AI in schools is starting to look less like an “education revolution” and more like a stress test of the old system. When you read the recent reports together, a pretty consistent story shows up: AI isn’t automatically improving learning—because schools are mostly using it to do traditional schooling more efficiently. And when you speed up an outdated model, you don’t get transformation. You get the same problems, just at machine speed.

A big part of the concern is developmental. Brookings’ Global Task Force on AI in education argues that generative AI can offer real support, but the risks can outweigh the benefits when AI becomes a substitute for the “effortful thinking” that builds understanding, judgment, and agency—especially for children and teens who are still forming learning habits (Burns et al., 2026). In other words, the tool is powerful, but the default incentives in school often push students toward using that power to bypass the very work that makes learning meaningful.
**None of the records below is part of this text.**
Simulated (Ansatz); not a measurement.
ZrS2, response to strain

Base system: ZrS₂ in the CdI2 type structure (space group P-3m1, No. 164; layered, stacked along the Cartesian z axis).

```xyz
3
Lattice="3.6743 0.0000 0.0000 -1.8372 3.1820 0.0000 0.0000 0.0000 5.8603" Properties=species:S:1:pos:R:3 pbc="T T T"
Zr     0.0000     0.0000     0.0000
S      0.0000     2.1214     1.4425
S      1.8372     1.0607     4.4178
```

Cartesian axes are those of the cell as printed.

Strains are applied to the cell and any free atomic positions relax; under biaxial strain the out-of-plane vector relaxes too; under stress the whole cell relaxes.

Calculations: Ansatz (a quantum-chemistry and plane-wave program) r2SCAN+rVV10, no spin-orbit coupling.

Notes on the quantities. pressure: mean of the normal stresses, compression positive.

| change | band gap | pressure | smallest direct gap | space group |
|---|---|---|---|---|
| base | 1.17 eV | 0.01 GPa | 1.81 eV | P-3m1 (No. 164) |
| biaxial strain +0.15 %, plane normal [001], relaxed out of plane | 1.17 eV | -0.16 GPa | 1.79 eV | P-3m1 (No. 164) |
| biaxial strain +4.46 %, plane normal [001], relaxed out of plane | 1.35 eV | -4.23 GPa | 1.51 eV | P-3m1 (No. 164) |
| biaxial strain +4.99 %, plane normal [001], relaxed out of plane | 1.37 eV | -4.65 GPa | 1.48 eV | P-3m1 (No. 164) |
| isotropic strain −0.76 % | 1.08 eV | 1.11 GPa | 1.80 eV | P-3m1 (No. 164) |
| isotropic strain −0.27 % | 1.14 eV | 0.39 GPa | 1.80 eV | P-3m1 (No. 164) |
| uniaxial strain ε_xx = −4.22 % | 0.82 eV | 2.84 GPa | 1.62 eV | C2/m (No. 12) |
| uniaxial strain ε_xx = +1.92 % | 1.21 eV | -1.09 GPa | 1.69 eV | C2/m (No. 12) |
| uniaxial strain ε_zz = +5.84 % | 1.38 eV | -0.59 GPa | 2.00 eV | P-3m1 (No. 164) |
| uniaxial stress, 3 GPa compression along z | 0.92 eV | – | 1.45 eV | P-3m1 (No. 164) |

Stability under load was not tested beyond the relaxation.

The climate data makes this harder to dismiss as an edge case. Pew’s national teen survey suggests that AI-assisted cheating (or at least the belief that it’s happening) is common enough to change norms inside schools (Pew Research Center, 2026). Once “everyone assumes AI anyway,” classrooms drift toward suspicion, policing, and defensive teaching—none of which is great for relationships or motivation.

There’s also the institutional readiness problem. CDT’s survey-based findings link expanding AI use in K–12 settings with increased risk exposure, including cybersecurity issues and other negative spillovers that schools are often not staffed or structured to handle well (Laird, 2025). This is less about “bad students” and more about schools plugging powerful tools into fragile governance: unclear guidance, uneven training, inconsistent expectations, and predictable confusion.

And then there’s the other “AI in schools” story that many people don’t mean when they say “AI”: surveillance. Investigative reporting by the Associated Press has documented serious privacy and security concerns around AI-enabled monitoring tools used on school devices, raising questions about whether the costs to trust and student privacy are being treated as acceptable collateral damage (Associated Press, 2025).

One more wrinkle: strict bans can drive AI use underground

This is where policy can accidentally make things worse. When schools respond with blanket “no AI” rules, it often doesn’t stop use—it just makes people less likely to admit it. Reporting on academic integrity confusion notes that students may avoid asking teachers for clarification because admitting any AI use could get them labeled a cheater (Gecker, 2025). That creates a bad dynamic: the system gets less honest, not more ethical.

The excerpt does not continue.